The privacy authorities are calling. Is your call centre data GDPR and CCPA compliant?
Every time someone calls your call centre, the conversation is recorded and transcribed into free-text data. This provides your business with a wealth of valuable data to derive insights from. The problem is, the way you are using the data today violates privacy regulations and puts you at risk of nine-figure fines and reputational damage.
Call centres often record and manage extremely sensitive data. For example, at a bank, a customer will provide their name, account number, and the answer to a security question (such as their mother’s maiden name). At a wealth management office, someone may call in and talk about their divorce proceedings. This information is not only incredibly personal, but using it for additional purposes without consent is against the law.
Data is transcribed for training purposes. However, the data is often repurposed. Businesses rely on this data for everything from upselling to avoiding customer churn – not to mention the revenue some earn from selling data.
But under GDPR, data cannot be used for additional purposes without the explicit consent of the data subject. To comply with privacy regulations, when data science and analytics are performed on the transcripts, a business must first inform and ask permission for each and every instance of use.

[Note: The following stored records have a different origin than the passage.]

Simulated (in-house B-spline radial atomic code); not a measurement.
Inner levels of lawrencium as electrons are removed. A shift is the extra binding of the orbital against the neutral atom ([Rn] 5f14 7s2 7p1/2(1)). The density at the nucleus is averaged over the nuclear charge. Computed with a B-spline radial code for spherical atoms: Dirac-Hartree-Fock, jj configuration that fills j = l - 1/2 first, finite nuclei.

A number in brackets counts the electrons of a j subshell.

Every time a business asks for permission, they risk requests for data deletion and denials of use that render the transcripts useless. This is because people do not want their data to be exposed, let alone be used to monitor their behaviour.
However, this does not mean all your transcript data is null and void. Why? Because by anonymizing data, you can protect customer privacy and take data out-of-scope from privacy regulations.
In other words, if you anonymize your call centre data, you can use the transcripts for any purpose.
However, anonymization of this kind of data is more complicated than applying traditional methods of privacy protection, like masking and tokenization. Audio transcripts are unstructured, and so using traditional anonymization methods render the data unusable.
If you use improperly anonymized transcript data for additional purposes, without consent, you will be found in violation of GDPR. This means your business can be fined up to 4% of your revenue. Mistaking partially protected data as anonymized, or hoping manual approaches to de-identification will work, is not legally acceptable. Just ask Google how that turned out for them.
To avoid this, businesses must utilize systematic privacy assessments that quantify the re-identification risk score of their data and establish automated privacy protection based on a predetermined risk threshold. With this, businesses can be certain of the anonymization of their transcripts and perform secondary actions without risking GDPR non-compliance.
State-of-the-art technologies will also enable businesses to measure and reduce the impact of privacy protection on the analytical value of data.
Call centre transcripts are a rich source of customer data that can generate valuable business insights. But blindly using this information can cost your business millions. Use an advanced privacy protection solution to anonymize your transcripts while retaining the analytical value.